If I put two calls side-by-side to determine the smallest measurable time duration:
// g++ -std=c++11 -O3 -Wall test.cpp
#include <chrono>
typedef std::chrono::high_resolution_clock hrc;
hrc::time_point start = hrc::now();
hrc::time_point end = hrc::now();
std::chrono::nanoseconds duration = end - start;
std::cout << "duration: " << duration.count() << " ns" << std::endl;
I've run this thousands of times in a loop, and I consistently get 40 ns +/- 2 ns on my particular 3.40GHz desktop.
However, when I look to see what is the shortest time I can sleep:
#include <thread>
hrc::time_point start = hrc::now();
std::this_thread::sleep_for( std::chrono::nanoseconds(1) );
hrc::time_point end = hrc::now();
std::chrono::nanoseconds duration = end - start;
std::cout << "slept for: " << duration.count() << " ns" << std::endl;
This tells me I slept on average 55400 nanoseconds, or 55.4 microseconds. Much greater than the time I expected.
Putting the above code into a for()
loop, I tried sleeping for different amounts, and this is the result:
Some questions I have:
What could explain these numbers?
There's a pretty obvious pattern, all your results are consistently 54000ns greater than the time you request to sleep. If you look at how GCC's this_thread::sleep_for()

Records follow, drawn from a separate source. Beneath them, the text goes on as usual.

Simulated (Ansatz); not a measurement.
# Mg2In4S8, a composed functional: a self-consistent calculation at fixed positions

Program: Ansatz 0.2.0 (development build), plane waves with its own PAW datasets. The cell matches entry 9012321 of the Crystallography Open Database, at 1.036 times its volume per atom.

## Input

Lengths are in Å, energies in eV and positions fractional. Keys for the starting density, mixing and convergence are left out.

is implemented on GNU/Linux you'll see it just uses nanospleep
and as Cubbi's comment says, calling that function can take around 50000ns. I would guess some of that cost is making a system call, so switching from user-space to the kernel and back.
Why does sleeping for a negative amount of time return 200+ ns, while sleeping for 0+ nanoseconds results in 50,000+ nanoseconds?
At a guess I'd say that the C library checks for the negative number and doesn't make a system call.
Is negative numbers as a sleep time a documented/supported feature, or did I accidentally stumble across some strange bug I cannot rely upon?
The standard doesn't forbid passing negative arguments, so it is allowed, and the function should return "immediately" because the time specified by the relative timeout has already passed. You can't rely on negative arguments returning faster than non-negative arguments though, that's an artefact of your specific implementation.
Is there a better C++ sleep call which would give me more consistent/predictable sleep times?
I don't think so - if I knew of one then we'd be using it in GCC to implement this_thread::sleep_for()
.
Edit: In more recent versions of GCC's libstdc++ I added:
if (__rtime <= __rtime.zero())
return;
so there will be no system call when a zero or negative duration is requested.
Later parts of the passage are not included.